The Rule takes effect immediately upon the President's signature.  It applies to all cases filed after its enactment, and applies to pending cases "insofar as is just and practicable."

I read about Congress' passage of the Rule on the Electronic Discovery Law blog. The full text of the Rule is below, the explanatory note is here.

 

Rule 502. Attorney-Client Privilege and Work Product; Limitations on Waiver

                                                                                                   

The following provisions apply, in the circumstances set out, to disclosure of a communication or information covered by the attorney-client privilege or work-product protection.

 

(a)            Disclosure made in a federal proceeding or to a federal office or agency; scope of a waiver. When the disclosure is made in a federal proceeding or to a federal office or agency and waives the attorney-client privilege or work-product protection, the waiver extends to an undisclosed communication or information in a federal or state proceeding only if:

(1)            the waiver is intentional;

(2)            the disclosed and undisclosed communications or informa­tion concern the same subject matter; and

(3)            they ought in fairness to be considered together.

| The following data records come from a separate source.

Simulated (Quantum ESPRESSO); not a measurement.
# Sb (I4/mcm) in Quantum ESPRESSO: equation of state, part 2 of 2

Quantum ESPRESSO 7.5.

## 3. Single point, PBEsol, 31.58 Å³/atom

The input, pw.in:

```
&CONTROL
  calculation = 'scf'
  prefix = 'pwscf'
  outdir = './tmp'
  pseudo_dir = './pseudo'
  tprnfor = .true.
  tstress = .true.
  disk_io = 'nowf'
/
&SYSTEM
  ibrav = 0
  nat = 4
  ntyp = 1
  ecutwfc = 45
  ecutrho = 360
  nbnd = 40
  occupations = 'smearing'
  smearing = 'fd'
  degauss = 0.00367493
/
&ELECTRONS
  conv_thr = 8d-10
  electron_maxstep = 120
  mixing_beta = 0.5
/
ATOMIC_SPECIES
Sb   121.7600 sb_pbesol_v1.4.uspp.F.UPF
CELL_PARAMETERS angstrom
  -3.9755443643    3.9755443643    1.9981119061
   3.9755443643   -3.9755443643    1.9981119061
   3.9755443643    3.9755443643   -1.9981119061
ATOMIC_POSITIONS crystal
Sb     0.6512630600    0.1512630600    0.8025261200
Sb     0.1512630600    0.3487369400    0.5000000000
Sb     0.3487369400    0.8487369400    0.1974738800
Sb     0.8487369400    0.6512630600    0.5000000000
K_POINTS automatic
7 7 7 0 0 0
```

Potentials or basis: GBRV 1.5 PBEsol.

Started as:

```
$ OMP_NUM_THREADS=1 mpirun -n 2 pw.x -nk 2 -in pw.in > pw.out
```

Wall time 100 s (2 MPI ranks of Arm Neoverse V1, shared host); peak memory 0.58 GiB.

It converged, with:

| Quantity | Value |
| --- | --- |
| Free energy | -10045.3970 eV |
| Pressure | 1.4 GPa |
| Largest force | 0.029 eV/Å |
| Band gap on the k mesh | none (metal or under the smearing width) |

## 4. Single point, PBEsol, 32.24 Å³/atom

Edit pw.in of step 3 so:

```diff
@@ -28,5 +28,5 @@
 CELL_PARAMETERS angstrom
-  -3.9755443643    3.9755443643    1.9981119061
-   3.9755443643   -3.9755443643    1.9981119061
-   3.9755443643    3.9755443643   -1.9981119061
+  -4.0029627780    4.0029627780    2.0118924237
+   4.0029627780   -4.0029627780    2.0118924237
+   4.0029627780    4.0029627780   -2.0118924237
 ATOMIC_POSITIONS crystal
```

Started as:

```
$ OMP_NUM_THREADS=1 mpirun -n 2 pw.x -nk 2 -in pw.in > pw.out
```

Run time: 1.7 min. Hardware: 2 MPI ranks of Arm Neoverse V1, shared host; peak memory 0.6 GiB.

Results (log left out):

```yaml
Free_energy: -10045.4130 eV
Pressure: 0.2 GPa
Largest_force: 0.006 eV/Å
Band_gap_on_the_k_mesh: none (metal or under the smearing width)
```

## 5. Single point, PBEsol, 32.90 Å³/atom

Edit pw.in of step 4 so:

(b)            Inadvertent disclosure. When made in a federal proceeding or to a federal office or agency, the disclosure does not operate as a waiver in a federal or state proceeding if:

(1)            the disclosure is inadvertent;

(2)            the holder of the privilege or protection took reasonable steps to prevent disclosure; and

(3)            the holder promptly took reasonable steps to rectify the error, including (if applicable) following Fed. R. 25 Civ. P. 26(b)(5)(B).

(c)             Disclosure made in a state proceeding. — When the disclosure is made in a state proceeding and is not the subject of a state-court order concerning waiver, the disclosure does not operate as a waiver in a federal proceeding if the disclosure:

(1)            would not be a waiver under this rule if it had been made in a federal proceeding; or

(2)            is not a waiver under the law of the state where the disclosure occurred.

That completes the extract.